In 2021, a Mississippi jury found Jeffrey Clyde Pitts guilty of sexually abusing his 4-year-old daughter. When the girl testified against her father in court, a screen was placed between her and Pitts to protect her from trauma.
That screen helped her provide the critical testimony, state officials said. But it may have been improper in light of the constitutional right for criminal defendants to face their accusers, the Supreme Court said Monday.
The 6th Amendment right of defendants to face their accusers has often clashed with the need to protect child sexual-abuse victims from trauma when they testify. In 1990, the Supreme Court held that placing a screen between a child victim and the defendant can be constitutional — but only if the trial court makes a special finding that the screen is necessary.
But “before invoking this procedure, a court must proceed with care,” the justices noted in Monday’s unsigned order. The Mississippi courts did not specifically consider whether the screen was needed in this case, the high court said in ordering the state’s Supreme Court to examine whether that error should result in a new trial for Pitts.

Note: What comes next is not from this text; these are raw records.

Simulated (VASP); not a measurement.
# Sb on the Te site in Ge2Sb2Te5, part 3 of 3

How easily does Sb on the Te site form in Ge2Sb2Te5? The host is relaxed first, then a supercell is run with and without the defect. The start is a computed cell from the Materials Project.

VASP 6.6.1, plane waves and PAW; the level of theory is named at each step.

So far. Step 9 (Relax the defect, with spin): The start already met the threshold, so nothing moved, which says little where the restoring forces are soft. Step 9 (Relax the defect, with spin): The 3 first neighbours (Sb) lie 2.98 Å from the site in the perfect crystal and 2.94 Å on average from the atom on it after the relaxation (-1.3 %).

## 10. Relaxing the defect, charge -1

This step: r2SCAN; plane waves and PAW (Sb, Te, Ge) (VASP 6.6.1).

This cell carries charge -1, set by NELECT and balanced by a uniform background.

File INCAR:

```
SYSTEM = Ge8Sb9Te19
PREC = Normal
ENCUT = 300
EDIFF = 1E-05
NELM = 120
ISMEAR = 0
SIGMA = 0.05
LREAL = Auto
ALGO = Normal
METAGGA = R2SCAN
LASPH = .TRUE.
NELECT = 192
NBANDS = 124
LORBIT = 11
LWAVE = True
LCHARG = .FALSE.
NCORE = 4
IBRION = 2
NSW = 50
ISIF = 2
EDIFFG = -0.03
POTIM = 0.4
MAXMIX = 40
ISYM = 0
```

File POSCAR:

In February 2021, a Rankin County jury found Pitts guilty of sexual battery. He was sentenced to 30 years in prison. But Pitts argues the trial court made no finding that the screen was needed. Instead, Pitts said, prosecutors invoked a Mississippi law that gives child witnesses the absolute right to a screen that allows them to testify without seeing the defendant. That violated his constitutional rights, necessitating a new trial, Pitts said.
The Mississippi appeals court, and later the state’s Supreme Court, rejected his argument. In May, Pitts appealed to the U.S. Supreme Court.
The high court noted on Monday that the trial judge had reservations about the Mississippi law, noting his “concerns about [his] ability to declare the statute unconstitutional and fail to follow it.”
Even if an error occurred, however, it may not be enough to prompt a new trial, the justices wrote.
“Just because a constitutional error took place at trial does not necessarily mean a new one must be held,” they noted.
Since at least the mid-1960s, the court has held that certain errors at a trial can be considered “harmless” if it is clear beyond reasonable doubt that the defendant would have been convicted anyway.
“This Court has held that the denial of the right to face-to-face confrontation is among those errors ‘subject to that harmless-error analysis,’” the high court wrote in its Monday order.
If the Mississippi Supreme Court finds the error in this case was harmless, the high court wrote, a new trial will not be necessary.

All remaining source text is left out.